Soft rate-limiting incoming API requests / connections approach by slowing them down?

hubertlepicki · November 21, 2020, 2:19pm

Hey all,

I have a slightly unusual problem. One of our clients has a public API, that is built on Elixir / Phoenix / Postgres.

I am thinking of rate-limiting the access to API because we are getting hundreds of requests per second already and a lot of clients seem to have bult very lazy clients that just hit our API every second or so.

While I can fairly easily implement something like plug-attack, which would return 401 / 403 / custom status code instantly, and I actually tried this approach, this fails to prevent attempts to contact the API, and also breaks some of the customers code that consumes the API in a naive loops.

I wonder if I get myself into trouble by implementing a Plug or cowboy handler that pauses instead of returning status code instantly for these abusive clients.

So, when user goes above rate limit, we simply :timer.sleep(10_000) in a Plug or similar.

Has someone here tried such approach, or maybe knows of a tools that I can use in front of my API to facilitate this behavior?

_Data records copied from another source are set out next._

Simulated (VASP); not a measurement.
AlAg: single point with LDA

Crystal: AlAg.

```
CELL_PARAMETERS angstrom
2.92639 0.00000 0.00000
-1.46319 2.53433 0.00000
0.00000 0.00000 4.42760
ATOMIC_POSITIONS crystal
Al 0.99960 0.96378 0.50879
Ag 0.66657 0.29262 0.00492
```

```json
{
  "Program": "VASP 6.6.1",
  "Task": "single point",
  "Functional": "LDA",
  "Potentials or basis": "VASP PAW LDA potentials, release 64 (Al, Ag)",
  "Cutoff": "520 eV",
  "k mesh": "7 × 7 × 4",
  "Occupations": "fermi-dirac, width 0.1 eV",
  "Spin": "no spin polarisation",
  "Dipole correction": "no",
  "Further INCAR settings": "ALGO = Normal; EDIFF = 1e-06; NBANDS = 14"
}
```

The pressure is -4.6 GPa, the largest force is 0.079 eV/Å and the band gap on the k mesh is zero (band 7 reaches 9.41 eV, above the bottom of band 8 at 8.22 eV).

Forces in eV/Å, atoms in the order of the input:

I am slightly worried about doing that on the Elixir side, as this would mean maintaining these connections in memory, and also possibly hitting system limits on open file descriptors etc. But maybe it’d be simply OK.

rjk · November 21, 2020, 2:54pm

I think it’s perfectly fine to return 429 status codes if it’s really excessive from their side. It sort of should always be in place if you want to make sure you stay up for all your clients. It’s the only official back pressure you can use towards (REST) API clients.

That said, if you want to try out delaying the requests I agree it’s not smart to do it within elixir/BEAM space as you will have to tweak and monitor a lot before you’re really sure it works as intended. (You will drain max conns and tcp somaxconn buffers quite fast if you’ve got a fast client) At the same time it’s a very implicit way to deal with things and therefore very hard to debug for both sides (later on).

If you want to experiment with delays or other forms of rate limiting I would look into something like the following:

But I would still advise to go the 429 status route because it’s well known and very explicit.

Goodluck

chasers · November 21, 2020, 2:58pm

Yeah I think your concerns are valid here. In general it sounds like not such a good idea. This is odd behavior, and not explicit. You’re going to be getting clients who wonder wtf is going on when your API is super slow.

IMO, do it like you normally would and fix the your clients client. Or just make it so you can set each client at a different rate limit.

hubertlepicki · November 21, 2020, 4:09pm

@rjk this looks very promising:

I will investigate that thank you so much!

l00ker · November 21, 2020, 4:22pm

Here’s a link to a blog post by Chris McCord in 2017 where he discusses building API rate limiting via ETS. You might find some useful ideas there as well.

Optimizing Your Elixir and Phoenix projects with ETS

al2o3cr · November 21, 2020, 7:12pm

This is going to tie up a Cowboy acceptor process; if enough requests come in that trip the ratelimit, you’ll eventually end up with EVERY acceptor sleeping and everything else waiting.

The customer’s code is already broken, this is just making it more apparent. If they’re requesting data over the network, they need to be prepared to handle network failures (or at least retry).

carterbryden · November 21, 2020, 8:05pm

Like rjk said, rate limiting with nginx in front can be as easy as adding a line to your virtual host. You can rate limit by number of requests, with room for bursts if you want, or you can limit it by bandwidth.